HM Treasury releases major EY study of UK financial tech sector

BVWire–UKIssue #10-1
January 21, 2020

industry analysis
economic forecast, valuation methodology, industry analysis

Business valuers concerned about fintech can get a great view of this critical sector from ‘UK FinTech: On the Cutting Edge,’ a just-released study HM Treasury commissioned back in 2014 as part of the Chancellor of the Exchequer’s goal of making the UK the ‘global capital of FinTech.’ Imran Gulamhuseinwala, EY’s fintech leader, led the study, whose prime purpose was to compare the local ecosystem with those in California, New York, Hong Kong, Singapore, Germany, and Australia.

The report begins by positioning the UK as the dominant player in this sector, looking at 2015 data:

We estimate that the UK FinTech sector represented c.£6.6b in revenue in 2015 and attracted c.£524m in investment. With c.61,000 people employed in the sector (c.5% of the total financial services (FS) workforce), more people work in UK FinTech than in New York FinTech, or in the combined FinTech workforce of Singapore, Hong Kong and Australia.

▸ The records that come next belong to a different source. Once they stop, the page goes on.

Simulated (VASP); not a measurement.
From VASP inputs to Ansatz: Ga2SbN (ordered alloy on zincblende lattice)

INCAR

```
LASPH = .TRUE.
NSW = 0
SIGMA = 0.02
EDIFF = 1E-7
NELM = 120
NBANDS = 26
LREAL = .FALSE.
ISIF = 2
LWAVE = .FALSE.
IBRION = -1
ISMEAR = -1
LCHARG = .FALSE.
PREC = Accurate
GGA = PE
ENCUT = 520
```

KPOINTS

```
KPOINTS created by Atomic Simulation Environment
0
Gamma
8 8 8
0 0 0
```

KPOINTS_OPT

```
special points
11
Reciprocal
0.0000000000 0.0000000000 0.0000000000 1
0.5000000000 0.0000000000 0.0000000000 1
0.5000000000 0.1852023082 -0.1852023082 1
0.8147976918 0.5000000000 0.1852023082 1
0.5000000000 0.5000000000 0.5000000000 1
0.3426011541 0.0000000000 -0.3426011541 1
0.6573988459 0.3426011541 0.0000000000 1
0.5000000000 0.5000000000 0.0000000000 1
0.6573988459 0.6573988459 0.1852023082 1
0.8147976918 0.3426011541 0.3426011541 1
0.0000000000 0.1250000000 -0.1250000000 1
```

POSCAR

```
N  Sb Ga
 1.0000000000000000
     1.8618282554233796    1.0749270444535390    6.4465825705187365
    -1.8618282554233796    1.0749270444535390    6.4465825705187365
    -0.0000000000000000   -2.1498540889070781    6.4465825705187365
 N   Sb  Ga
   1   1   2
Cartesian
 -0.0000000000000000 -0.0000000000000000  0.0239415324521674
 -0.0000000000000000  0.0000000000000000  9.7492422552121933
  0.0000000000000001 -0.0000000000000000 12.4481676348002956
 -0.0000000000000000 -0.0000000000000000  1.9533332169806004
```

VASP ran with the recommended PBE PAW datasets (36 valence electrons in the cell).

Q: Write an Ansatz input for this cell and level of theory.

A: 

Over half (54%) of UK fintech firms are in the banking and payment subsector, followed by credit and lending (20%), and investment management and capital markets (12%). Insurance, pension, and retail fintech make up most of the balance.

That being said, capital and valuation questions pose some challenges. The EY study finds that the government policy and human capital positions are stronger than the other international fintech ecosystems. And there are many effective financing schemes for startup fintech. Still, investment support for middle-market and listed fintech companies in the UK falls far short of the kind of capital available in California or New York, and meanwhile China is entering the market with major investments. This tends to drive successful UK fintech firms toward the NYSE or Nasdaq, though the LSEG’s ‘profile has continued to rise within the financial services sector with notable listing over the past two years.’ Much of this success has resulted from the 2014 Project Innovate programme.